The antiwar letter triggered a scandal when some of the Council members made a statement in support of the “special military operation” on the very next day. Alexei Navalny’s supporters listed the signatories of the second letter as candidates for future European sanctions. Eventually, both statements were taken down from the Association’s website, and those who signed the antiwar letter received the demand to recall their signatures, according to The Insider's interviewees.

The Insider's source in the FBA shared that one of the antiwar letter signatories, the president of the Moscow Region Bar Association Alexei Galoganov, withdrew his signature and signed the other statement.

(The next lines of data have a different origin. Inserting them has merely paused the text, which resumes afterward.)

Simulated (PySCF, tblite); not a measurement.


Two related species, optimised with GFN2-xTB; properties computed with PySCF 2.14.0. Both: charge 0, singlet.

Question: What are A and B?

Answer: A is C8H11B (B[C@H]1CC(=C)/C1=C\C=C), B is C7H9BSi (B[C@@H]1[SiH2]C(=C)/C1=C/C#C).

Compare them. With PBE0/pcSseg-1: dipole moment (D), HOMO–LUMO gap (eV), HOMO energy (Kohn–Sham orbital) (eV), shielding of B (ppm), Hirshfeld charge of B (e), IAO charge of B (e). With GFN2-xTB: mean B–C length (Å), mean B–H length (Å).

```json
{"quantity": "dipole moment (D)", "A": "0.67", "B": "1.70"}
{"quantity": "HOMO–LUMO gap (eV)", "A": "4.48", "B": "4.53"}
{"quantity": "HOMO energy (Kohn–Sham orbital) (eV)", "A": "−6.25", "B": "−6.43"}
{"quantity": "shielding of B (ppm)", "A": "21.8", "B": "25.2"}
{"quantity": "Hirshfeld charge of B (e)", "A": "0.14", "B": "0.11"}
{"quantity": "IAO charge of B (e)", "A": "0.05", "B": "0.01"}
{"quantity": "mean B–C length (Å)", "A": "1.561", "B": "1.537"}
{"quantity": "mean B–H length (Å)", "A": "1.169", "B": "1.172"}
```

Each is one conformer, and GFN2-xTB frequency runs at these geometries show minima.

In December 2022, Federal Bar Association President Yury Pilipenko, who had appeared to be loyal to the regime, was demonstratively removed from his post for signing the antiwar letter. The legal community feared he would be replaced with Mikhail Tolcheev, a lawyer accused of ties to security services and servility to the government, says a source at the FBA. However, it was low-profile lawyer Svetlana Volodina who took over as president. “It wasn't even a compromise; it was a good option,” says The Insider's interviewee on behalf of the community.

Soon after, new bar associations were established in the so-called people’s republics of Donetsk and Luhansk and the occupied Kherson Region and Zaporizhzhia, our interviewee recalls. Volodina later joined the Ministry of Justice Board.

“The bar has been exsanguinated”: The Belarus case

The situation in Russia’s legal community will soon resemble that in Belarus, where many lawyers have already faced unprecedented pressure, according to Belarusian attorneys interviewed by The Insider.

Before 2010, repressions against lawyers in Belarus were mostly targeted, matching the individual repressions against members of the opposition. “In 2011, about a dozen attorneys fell prey to this approach. They were disbarred, expelled from the board, and as far as I know, none of them has resumed practice,” says Pavel Sapelka, lawyer of the Viasna Human Rights Center.

At the same time, strangely enough, the prosecution of specific lawyers was accompanied by increased profits for the entire legal community, the lawyer notes:

“Amended in 2011, the Law on the Bar further entrenched the bar's dependence on the Ministry of Justice. Nevertheless, it provided, by way of compensation, an opportunity to diversify one's legal activities. Thus, in addition to legal consultations (the only form of lawyers' work), Belarusian lawyers could found bureaus or practice law individually.”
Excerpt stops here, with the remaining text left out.